After the microphone comes the microphones amplifier (the pre-amp). The job of a microphone pre-amp is to buffer and boost the signal of a microphone, as the outputted electrical signal directly from a microphone is extremely weak. There are two types of pre-amps: Tube pre-amps, and solid state (transistor) preamps. These two different types of pre-amps handle attack transients in very different ways, making a signal sound more or less punchy. Solid-state pre-amps handle attack transients much better and clearer than tube pre-amps. Solid-state pre-amps are superior when recording drums, as attack transients are very important, whilst tube pre-amps are better when recording guitar and vocals, as they sound warmer, and sharp P and S sounds are less present in vocals.

There are many types of speaker and monitor systems, but there are a few guidelines to follow to find the right fit. The most important consideration with speakers is accuracy. One should always look for a speaker system that can accurately reproduce transients, timbre, dynamic range, and distortion. Fletcher Munson principles should be applied to match one's musical style and volume preferences (some speakers are made to sound good soft, and some are made to sound better when cranked). A fair rule of thumb is that the more expensive a monitor is, the better it is, as monitors are not usually marketed to the consumer market, and as a result, prices are not so much a result of marketing, but rather an indication of quality.

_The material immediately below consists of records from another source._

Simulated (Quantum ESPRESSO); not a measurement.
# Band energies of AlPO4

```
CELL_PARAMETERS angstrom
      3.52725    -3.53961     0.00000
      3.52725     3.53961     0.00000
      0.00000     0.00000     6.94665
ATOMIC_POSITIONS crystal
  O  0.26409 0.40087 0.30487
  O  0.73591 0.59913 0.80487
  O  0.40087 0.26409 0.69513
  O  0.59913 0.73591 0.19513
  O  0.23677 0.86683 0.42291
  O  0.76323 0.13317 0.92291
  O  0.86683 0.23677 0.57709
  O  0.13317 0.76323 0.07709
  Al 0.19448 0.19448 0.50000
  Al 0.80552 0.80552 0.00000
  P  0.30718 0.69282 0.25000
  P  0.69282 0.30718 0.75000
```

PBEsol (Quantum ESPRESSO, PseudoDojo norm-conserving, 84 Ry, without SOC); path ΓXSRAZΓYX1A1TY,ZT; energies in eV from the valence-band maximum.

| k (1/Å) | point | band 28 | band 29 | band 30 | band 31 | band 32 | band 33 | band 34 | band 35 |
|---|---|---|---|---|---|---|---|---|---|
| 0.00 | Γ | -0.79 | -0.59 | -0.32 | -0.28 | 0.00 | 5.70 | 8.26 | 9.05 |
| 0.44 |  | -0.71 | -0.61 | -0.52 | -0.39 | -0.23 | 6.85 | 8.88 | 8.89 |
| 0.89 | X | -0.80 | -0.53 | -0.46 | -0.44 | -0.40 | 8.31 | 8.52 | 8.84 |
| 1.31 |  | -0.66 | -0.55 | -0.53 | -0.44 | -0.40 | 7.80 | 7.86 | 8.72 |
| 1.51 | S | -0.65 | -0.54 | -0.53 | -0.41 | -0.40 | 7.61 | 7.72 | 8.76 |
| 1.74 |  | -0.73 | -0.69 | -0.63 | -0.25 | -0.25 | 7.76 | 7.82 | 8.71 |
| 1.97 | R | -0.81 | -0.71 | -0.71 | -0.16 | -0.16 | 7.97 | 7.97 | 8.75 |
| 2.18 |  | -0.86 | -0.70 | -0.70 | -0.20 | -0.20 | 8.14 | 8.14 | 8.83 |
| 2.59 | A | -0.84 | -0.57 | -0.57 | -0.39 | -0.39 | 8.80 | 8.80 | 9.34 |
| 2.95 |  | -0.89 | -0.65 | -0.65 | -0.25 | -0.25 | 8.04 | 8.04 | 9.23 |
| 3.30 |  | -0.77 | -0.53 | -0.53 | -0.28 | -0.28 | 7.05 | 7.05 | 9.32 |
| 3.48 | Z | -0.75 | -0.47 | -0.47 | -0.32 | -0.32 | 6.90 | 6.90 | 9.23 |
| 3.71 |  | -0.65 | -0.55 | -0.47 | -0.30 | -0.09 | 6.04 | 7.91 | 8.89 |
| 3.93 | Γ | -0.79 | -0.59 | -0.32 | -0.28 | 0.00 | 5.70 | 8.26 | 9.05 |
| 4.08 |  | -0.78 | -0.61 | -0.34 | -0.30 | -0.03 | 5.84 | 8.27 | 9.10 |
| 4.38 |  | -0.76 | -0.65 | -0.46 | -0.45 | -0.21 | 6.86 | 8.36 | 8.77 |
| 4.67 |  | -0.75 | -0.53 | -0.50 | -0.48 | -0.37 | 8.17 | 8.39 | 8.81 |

Unlike monitors, headphones are made for the mass market, and often price is not an indication of quality. Fletcher/Munson curves should also be applied when choosing headphones.

Finally in equipment, there are cables. Better cables contain more oxygen-free copper. There are many types of cables. Here, a few common types will be explained. XLR Cables are very commonly used by almost all microphones and consoles. They have three conductors, and waveforms travelling down pin 2 and 3 are mirror images of each other. They should be wired carefully, as if wired incorrectly, they will cancel each other out. The next type of cable is ¼”. There are two types: Balanced and unbalanced. Balanced cables usually have higher noise interference ratings than unbalanced cables. Another type of cables are TT jacks and plugs. These were originally used for telephone switchboards, so they are very robust. Many pro recording bays use them as they are small, yet reliable and strong. Lastly, MIDI is a low level digital data interface between two switches. This allows for automation and syncing, and is very useful for live DJ'ing. There are many, many more types of cables out there.

Signal Processing

When processing waveforms, there are two main approaches: analogue and digital processing. Analogue processing was the method that was used for all recording up until the 1980s. It is a brute-force-like approach that is very inefficient. An analogue approach is one that uses electrical equipment that processes waveforms in a way that the voltage is analogous to the waveform. This means that at any point in the signal chain, the voltage can be measured and will be directly related to the original waveform. Unfortunately, most analogue storage mediums (such as tape) break down over time, and can introduce distortion and other artefacts. This breaks the rule of never altering a waveform without artistic purpose. In addition, because analogue processing is terribly inefficient, the original signal must be amplified many times, which can degrade the quality and add unwanted artefacts. Despite these negative aspects, analogue processing is sometimes still used today (for example, the new Foo Fighters record was recorded completely using tape), as if done right by an experienced artist, analogue systems can subtly change the source audio in a very artistically pleasing way.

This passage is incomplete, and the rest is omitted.